It's Been Some Time

March 2013
I have coasted for over a year now, struggling with my purpose, finding that perfect postioning that God wants me to be in. I wish God had better signs for us when we are or aren't doing what he has called us to do. Perhaps it would be like a parking sign from God: "Reserved Parking" this is your lane, your place, your role. THIS is where I want you to be, what I am calling for you to do.

People have asked why I haven't blogged in a while. Not sure other than I haven't felt 'on my game'. Sometimes it seems we are supposed to always be searching, raising the bar, striving for more (maybe that is my next entry ;-) not being satisfied with where we are. which is why I think I havnt been 'settled' and mot confident to share and write. But I have thought about my blog often. Enough that I have come back to my blog frequently just to see who I was when I wrote it, how I felt, and what was on my heart a year ago. I read old posts, relived old experiences, and felt stirrings of purpose and passion arise. I even found old drafts of blog entries, like the one I am about to share with you now. It is funny, it has been a year since I wrote it, but it could have been yesterday. :-) (and 'No Show Jen', if you ever come across this entry, it is NOT about you ;-)


January 2012
Show Up.

Every new year, instead of "resolutions", I find a word that resonates with me to apply to what I do, why I do it, and how I do it. "Hope", "Believe", "Focus", "Intent" have been some of the past. However, this year as hard as I tried to "let" something surface for me, no words were coming to me. I was trying - thinking hard, meditating, reading, running (this is where many things land with me), asking myself questions, but nada. Which seemed to be right on course with what I was feeling was a lack of goals or focus for the year.
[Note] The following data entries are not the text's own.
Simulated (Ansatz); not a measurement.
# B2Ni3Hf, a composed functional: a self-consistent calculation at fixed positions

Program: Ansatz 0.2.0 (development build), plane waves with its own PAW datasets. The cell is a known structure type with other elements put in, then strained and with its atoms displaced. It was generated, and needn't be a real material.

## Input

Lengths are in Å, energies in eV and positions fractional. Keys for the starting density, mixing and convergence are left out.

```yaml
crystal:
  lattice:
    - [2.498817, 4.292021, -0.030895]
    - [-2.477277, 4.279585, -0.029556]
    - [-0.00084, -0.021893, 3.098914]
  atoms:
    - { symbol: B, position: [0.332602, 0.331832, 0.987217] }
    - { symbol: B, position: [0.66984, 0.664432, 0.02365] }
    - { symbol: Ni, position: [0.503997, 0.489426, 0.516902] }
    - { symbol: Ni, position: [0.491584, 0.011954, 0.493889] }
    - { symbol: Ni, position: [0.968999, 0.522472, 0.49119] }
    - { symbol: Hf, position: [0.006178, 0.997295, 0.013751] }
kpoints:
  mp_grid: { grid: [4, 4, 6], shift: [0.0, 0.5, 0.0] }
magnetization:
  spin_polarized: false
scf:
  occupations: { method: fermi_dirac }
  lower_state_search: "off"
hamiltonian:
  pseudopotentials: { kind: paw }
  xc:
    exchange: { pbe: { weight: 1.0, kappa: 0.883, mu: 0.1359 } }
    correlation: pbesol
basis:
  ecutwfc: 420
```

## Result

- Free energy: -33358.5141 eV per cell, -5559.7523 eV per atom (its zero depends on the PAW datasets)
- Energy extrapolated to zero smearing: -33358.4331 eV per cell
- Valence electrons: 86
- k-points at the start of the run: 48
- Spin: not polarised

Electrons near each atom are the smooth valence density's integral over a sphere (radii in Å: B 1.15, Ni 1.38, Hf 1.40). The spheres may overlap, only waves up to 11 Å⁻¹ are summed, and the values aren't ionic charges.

Last year, before January 1, I was planned out through May. I could tell you what I was doing almost any given hour, why I was doing it and what the overall purpose and intent was. Last year was a fast lane. My word last year was "Relentless". It came to me easily. I don't know if it was the bike wreck, having a dream taken away because of it, or having experienced something and knowing I could do better, but the bar was set and I was going after it. I found myself moving at the speed of light taking down bucket list goals that I hadn't intended on a year ago.

But now what? I kept mentally moving in psycho-circles asking myself what that "grandiose" goal would be this year, then questioning myself "why did there have to be a "grandiose" goal this year," then digging deeper and trying to define what a "grandiose goal was anyway - by whose definition did it ever become grandiose, for pete's sake"?!? I was continually looking down the road trying to decide what I needed to do and/or become in 2012 to grow to higher levels.

Then I read a friend's blog. She was struggling by questioning daily if she was on God's path, fulfilling His goals and expectations for her. Her husband shared with her what a friend told him and those two words settled into my soul and made all the sense in the world to me.

Show Up.

It doesn't have to be grandiose. It doesn't have to be something you're preparing for in the future. It doesn't have to be about big events, big dreams, big perceptions. It can all be about who you are and what you are doing right now. Just Show Up.

Show Up in every moment, in every day and in every thing you do. Don't worry about what you're training for - there doesn't have to even be a "for". Just Show Up daily. Work out like there's no workout tomorrow. Go for a bike ride like there's not going to be another one. Run with the sunlight (or moonlight ;-) shining on your face like it may never shine again. Press that weight or hold that plank like its the only one you will ever do. Show Up. Right here, right now.

Wake up every morning and Show Up at the breakfast table with your kids. Before they leave for the day, Show Up in your conversation about what their day will entail. Look them in the eye and connect with their soul. Show Up.

When your husband leaves the house for the day, Show Up for that goodbye kiss :-) Make it a good one. Tell him he's "Hot" (if you don't, somebody else might!) Kiss him like there is no tomorrow. In fact, I remember my husband telling me that his parents NEVER departed angry because with the line of duty his father was in, they truly never knew if he would come back. And one day he didn't. Show Up before its too late.

Show Up with the people you are blessed to interact with during the day. Be all you can be for them. Give them all you have to give. We all have gifts. Use them. Show Up.

When you wake up at 4:30am to drive to the start line of your next race or prepare for that big presentation, don't get caught up in the stress and jitters. The nerves aren't about you. The nerves are usually about what you think others will think of you. And who cares. Its your ride. Its your journey. Just Show Up and give it what you have to give. Period. Show Up.

Those two little words aren't taking me away from making big goals this year. Instead, they are helping me live more in the moment with fewer pressures about what I'm going to do and how I'm going to do it. Heck, I'm not really even guaranteed a tomorrow. So why fret about it? I just need to Show Up today!